How should we understand the Senate’s failure to pass the USA Freedom Act on Tuesday? I’m not sure. But I’m pretty sure it’s misguided to propose, as Steve Vladeck did yesterday, that the failure represents the “end of the Snowden affair”—“the end of the 17-month-long national conversation over how to reform U.S. foreign intelligence surveillance authorities.”

As Steve notes, Senator Leahy managed to do something quite remarkable: he drafted a surveillance-reform bill that garnered the support of major civil-liberties groups, the biggest technology companies, and the intelligence community. Steve is certainly right that the Senate’s vote was a disappointment. That the Senate was unable to pass the bill suggests that there may be something very wrong with the Senate.

But it tells us very little about the prospects for surveillance reform. It’s not just that the Senate will be forced to return to the question of surveillance reform before Section 215 sunsets. (Members of Congress and the administration have already signaled that they intend to revive reform legislation next year.) It’s also that Congress isn’t the only forum in which surveillance reform can be achieved. 

Three federal appeals courts—the Second Circuit, the D.C. Circuit, and the Ninth Circuit—are already considering challenges to the NSA’s call-records program. Those challenges could end that program and have significant implications for other mass-surveillance programs as well. Multiple district courts are considering challenges to surveillance conducted under section 702 of the Foreign Intelligence Surveillance Act. Those challenges could have implications not only for the UPSTREAM and PRISM programs but also for surveillance under Executive Order 12333.

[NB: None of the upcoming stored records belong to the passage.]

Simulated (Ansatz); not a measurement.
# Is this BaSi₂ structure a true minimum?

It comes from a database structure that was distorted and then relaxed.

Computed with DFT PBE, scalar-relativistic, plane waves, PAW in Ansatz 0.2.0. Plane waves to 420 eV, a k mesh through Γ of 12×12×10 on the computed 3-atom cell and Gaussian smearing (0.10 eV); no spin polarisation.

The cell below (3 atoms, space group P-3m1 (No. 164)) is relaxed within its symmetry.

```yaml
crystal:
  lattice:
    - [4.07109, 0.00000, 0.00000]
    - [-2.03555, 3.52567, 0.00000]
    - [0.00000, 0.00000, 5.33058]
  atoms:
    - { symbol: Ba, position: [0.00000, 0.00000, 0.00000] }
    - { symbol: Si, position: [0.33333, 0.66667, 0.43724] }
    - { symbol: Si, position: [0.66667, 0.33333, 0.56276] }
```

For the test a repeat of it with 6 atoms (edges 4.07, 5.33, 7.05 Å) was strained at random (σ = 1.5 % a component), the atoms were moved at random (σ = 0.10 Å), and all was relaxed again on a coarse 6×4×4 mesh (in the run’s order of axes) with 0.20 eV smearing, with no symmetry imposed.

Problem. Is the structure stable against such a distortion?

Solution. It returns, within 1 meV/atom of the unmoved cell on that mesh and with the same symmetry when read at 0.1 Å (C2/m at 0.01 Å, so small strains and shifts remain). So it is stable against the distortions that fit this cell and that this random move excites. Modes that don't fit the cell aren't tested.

The technology companies whose cooperation the government needs in order to conduct surveillance have already taken multiple steps to limit government surveillance. Apple has adopted encryption by default. Microsoft is challenging the government’s authority to compel the production of data stored by U.S. companies abroad. Twitter is challenging the constitutionality of the national-security-letter provisions. The technology companies will continue to do these things whether or not Congress manages to pass a surveillance-reform bill. They are doing these things because they believe, quite rightly, that their customers care about their privacy.

To be sure, there are some reforms that can’t be achieved without lawmakers. Only Congress can make much-needed structural changes to the Foreign Intelligence Surveillance Court (FISC), for example. But even at the FISC, reform is already in the air. Before the Snowden revelations, the Court rejected multiple appeals for release of court opinions and briefs filed under seal. Since the revelations, the Court has released opinions, transcripts, and briefs.

Congress should pass a surveillance-reform bill. That it hasn’t done so already represents a disturbing abdication of responsibility. But if Congress fails to impose reforms, it will succeed only in marginalizing itself. The courts will act. Technology companies will act. Reform is coming, whether Congress embraces it or not.